As I prepare to make my exit from Vermont it seems only right to look back at my flatlander’s perspective on my arrival. Here’s one of the more popular Bloggle posts on the matter — from November, 2005, “Vermonter Quiz, Winter Edition.”
The Winter issue of Vermont Life magazine (no, the magazine title is not intended to be ironic) boasts a contest… a quiz whereby you may determine just how true a Vermonter you really are. Being a recent transplant — and a flatlander, at that — I quickly thumbed to the quiz pages, hoping to learn something new about my adopted home.
As it happens, not only do the editors not provide the answers to their 49 questions — not even as to why they seemingly lost their enthusiasm before they could advance the count to a nice, round 50 — from this flatlander’s point of view they’re asking the wrong questions. After all, I don’t lose any sleep over the fact that I don’t know the length of the state of Vermont, or of Vermont’s Long Trail (me, I thought a Long Trail was measured by its weight in ounces). Nor do I know the answer to the question, What is the smallest (organized) town in Vermont? Are they suggesting that some towns really have their act together, while others are merely confused federations of local taxpayers? A true Vermonter probably knows…

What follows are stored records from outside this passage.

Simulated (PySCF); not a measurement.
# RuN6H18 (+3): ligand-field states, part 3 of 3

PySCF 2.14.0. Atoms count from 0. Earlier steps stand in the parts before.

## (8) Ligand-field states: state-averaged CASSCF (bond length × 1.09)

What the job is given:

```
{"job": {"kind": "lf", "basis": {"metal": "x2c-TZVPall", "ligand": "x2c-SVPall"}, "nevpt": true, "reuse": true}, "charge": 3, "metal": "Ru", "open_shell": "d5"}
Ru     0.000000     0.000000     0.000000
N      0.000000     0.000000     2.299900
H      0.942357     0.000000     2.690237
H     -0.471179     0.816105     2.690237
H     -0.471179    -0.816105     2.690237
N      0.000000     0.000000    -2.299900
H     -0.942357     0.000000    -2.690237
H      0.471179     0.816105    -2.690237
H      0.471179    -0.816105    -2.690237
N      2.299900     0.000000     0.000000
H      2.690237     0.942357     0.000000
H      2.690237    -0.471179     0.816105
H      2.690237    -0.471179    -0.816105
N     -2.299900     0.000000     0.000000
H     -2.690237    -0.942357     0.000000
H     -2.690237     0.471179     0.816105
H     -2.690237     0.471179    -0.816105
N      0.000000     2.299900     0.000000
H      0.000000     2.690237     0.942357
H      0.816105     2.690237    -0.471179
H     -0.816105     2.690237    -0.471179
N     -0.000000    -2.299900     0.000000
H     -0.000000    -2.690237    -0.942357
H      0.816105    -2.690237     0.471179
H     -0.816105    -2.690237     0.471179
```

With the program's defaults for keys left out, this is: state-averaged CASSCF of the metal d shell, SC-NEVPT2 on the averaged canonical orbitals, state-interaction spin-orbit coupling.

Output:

I’d think they could do those of us with a low Vermont Quotient a genuine service by asking questions that are truly relevant to the Vermont Experience… and, of course, providing a handy answer key. And so, in an effort to promote the general welfare of fellow transplants, flatlanders and other folk from Summer Else, I submit the following questions — and my understanding thus far of what the answers may be, ’cause heaven knows I haven’t been able to find a clue on Answers.com – for inclusion in the Vermonter Canon.
- What’s a plowbill? A: This is the heart-stoppingly awesome sum of money you will be paying to a neighbor who has a truck or tractor with a snow blade attachment. It is a base rate that does not include tips or gratuities, which are not only appreciated, but evaluated to determine the relative urgency of removing the snow from your driveway as opposed to the drive of the guy down the road who pays in advance — in cash — and furthermore has a cute daughter of dating age.
- My street sign reads PVT. What’s that mean? A: This is, in fact, an abbreviation for the Latin, Peculium Vermonti Terminum, or, the property of Vermont ends here. This means that neither the state of Vermont nor any of its townships (no matter how organized) make any claim to this property whatsoever… just think of that street as being a long feeder lane for your driveway, and refer to Question #1.
- Is it true that Vermonters have 23 words for snow? A: No. In fact, Vermonters rarely refer to snow at all, save for waving a dismissive hand at “that white stuff”. Flatlanders, however, employ dozens of clever phrases to describe snow, many of which were made famous by comedian George Carlin… and some of which would likely make Mr. Carlin blush furiously.
- Why are there 5 foot poles on top of all the fireplugs? A: On account of all that white stuff.
- The weatherman calls it a mild winter, but my thermometer reads 12 degrees below zero. What do Vermonters consider cold?
A: You see all those red barns? It’s cold when they turn blue.